AI Stocks Enter 'Blowoff Top' Phase: Is the Bull Run Over?

The global technology sector is currently weathering a brutal selloff, leaving investors questioning whether the Artificial Intelligence (AI) revolution has hit a ceiling. While heavy losses in Korean tech stocks and US Mag-7 names have sparked fears of a bubble burst, market experts suggest this may be a necessary correction rather than a permanent collapse.

The 'Blowoff Top' and the Necessity of Correction

According to Jonathan Schiessl, Deputy CIO at Westminster Asset Management, certain segments of the AI market—particularly memory chipmakers like Samsung and SK Hynix—had "gone vertical." This rapid, parabolic ascent signaled a "blowoff top" phase, characterized by frenzied buying and heavy leverage.

Schiessl argues that when investor positioning becomes too crowded in a single trade, a steep reversal is inevitable. However, he maintains that the underlying thesis for AI has not broken down. Unlike traditional speculative bubbles, the current US market is bolstered by extraordinary corporate earnings. Many Mag-7 companies possess valuation support grounded in actual earnings growth rather than mere hype, providing a floor for the broader market.

The Real Risk: Rising Global Cost of Capital

While the technology itself remains robust, the structural risk lies in the macroeconomic environment. The sheer volume of global capital required to fund AI data centers, defense spending, energy transitions, and government borrowing is immense.

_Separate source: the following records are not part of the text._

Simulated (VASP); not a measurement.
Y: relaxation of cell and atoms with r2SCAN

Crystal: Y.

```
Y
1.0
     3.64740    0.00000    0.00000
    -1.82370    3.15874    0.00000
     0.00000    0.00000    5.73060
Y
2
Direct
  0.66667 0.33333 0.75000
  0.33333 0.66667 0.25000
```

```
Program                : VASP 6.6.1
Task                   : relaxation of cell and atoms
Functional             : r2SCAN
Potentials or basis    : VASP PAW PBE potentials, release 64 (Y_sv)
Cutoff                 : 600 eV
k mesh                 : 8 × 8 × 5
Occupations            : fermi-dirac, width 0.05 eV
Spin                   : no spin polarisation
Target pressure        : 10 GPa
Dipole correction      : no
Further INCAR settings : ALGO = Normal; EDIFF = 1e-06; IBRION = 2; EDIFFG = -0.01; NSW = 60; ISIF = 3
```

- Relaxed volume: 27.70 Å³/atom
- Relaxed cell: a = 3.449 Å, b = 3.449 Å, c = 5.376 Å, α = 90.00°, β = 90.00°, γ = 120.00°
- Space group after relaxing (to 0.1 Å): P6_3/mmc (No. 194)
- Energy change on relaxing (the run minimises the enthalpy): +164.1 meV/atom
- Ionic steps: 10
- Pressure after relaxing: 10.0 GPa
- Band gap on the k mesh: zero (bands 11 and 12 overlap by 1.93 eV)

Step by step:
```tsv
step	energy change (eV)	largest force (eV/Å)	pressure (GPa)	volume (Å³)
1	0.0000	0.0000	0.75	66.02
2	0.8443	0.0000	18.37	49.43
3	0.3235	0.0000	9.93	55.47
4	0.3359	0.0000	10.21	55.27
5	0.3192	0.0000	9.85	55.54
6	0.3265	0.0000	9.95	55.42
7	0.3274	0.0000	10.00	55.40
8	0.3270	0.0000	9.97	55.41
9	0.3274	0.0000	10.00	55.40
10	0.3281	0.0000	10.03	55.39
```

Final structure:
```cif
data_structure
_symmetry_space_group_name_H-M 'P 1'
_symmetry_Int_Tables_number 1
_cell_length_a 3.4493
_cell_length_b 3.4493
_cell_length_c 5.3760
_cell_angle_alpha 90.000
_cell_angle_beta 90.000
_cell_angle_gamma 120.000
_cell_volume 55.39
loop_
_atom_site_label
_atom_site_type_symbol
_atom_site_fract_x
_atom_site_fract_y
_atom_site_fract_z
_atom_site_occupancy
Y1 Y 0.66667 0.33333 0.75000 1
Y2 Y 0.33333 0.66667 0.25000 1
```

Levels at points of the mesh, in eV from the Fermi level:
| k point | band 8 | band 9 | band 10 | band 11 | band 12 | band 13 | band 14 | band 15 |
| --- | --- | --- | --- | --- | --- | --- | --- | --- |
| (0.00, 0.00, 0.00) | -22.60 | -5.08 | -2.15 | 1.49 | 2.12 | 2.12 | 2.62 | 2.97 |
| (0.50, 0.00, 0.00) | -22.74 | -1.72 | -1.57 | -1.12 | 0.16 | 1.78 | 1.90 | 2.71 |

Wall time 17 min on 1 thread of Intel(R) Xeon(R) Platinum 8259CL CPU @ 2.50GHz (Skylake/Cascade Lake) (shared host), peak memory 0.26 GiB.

Schiessl warns that the global cost of capital is trending upward. "Globally, capital is only going one way, which is up," he noted, suggesting that higher interest rates and borrowing costs could become a significant blocker for the massive funding required to sustain the data center expansion story. While cheaper AI models emerging from China might drive adoption, the sector needs a period of cooling to absorb the current concentration of investor capital.

India's Unique Position: Insulation and Caution

Interestingly, India’s perceived lack of direct exposure to the AI hardware race is currently acting as a strategic advantage. Because India lacks a major domestic chip or AI hardware ecosystem, the local markets are largely insulated from the forced liquidations currently hitting the US and South Korean markets.

However, Schiessl remains cautious regarding the Indian IT sector. Despite a recent derating in stock prices, he views the business model of traditional outsourcing as being under genuine threat from AI disruption. With Indian IT trading at approximately 18 times earnings—significantly higher than Chinese internet stocks at 12 times—the sector lacks the earnings visibility required to justify a bullish stance.

Key Takeaways

  • Market Correction: The current AI selloff is viewed as a "blowoff top" correction caused by vertical price movements and crowded trades, rather than a total collapse of the AI thesis.
  • Capital Constraints: The primary long-term risk to the AI infrastructure story is the rising global cost of capital, which could limit the funding available for massive data center projects.
  • India Outlook: While India is shielded from the direct AI hardware selloff, the Indian IT sector remains a "sell" or "avoid" zone due to high valuations and the structural threat AI poses to traditional outsourcing models.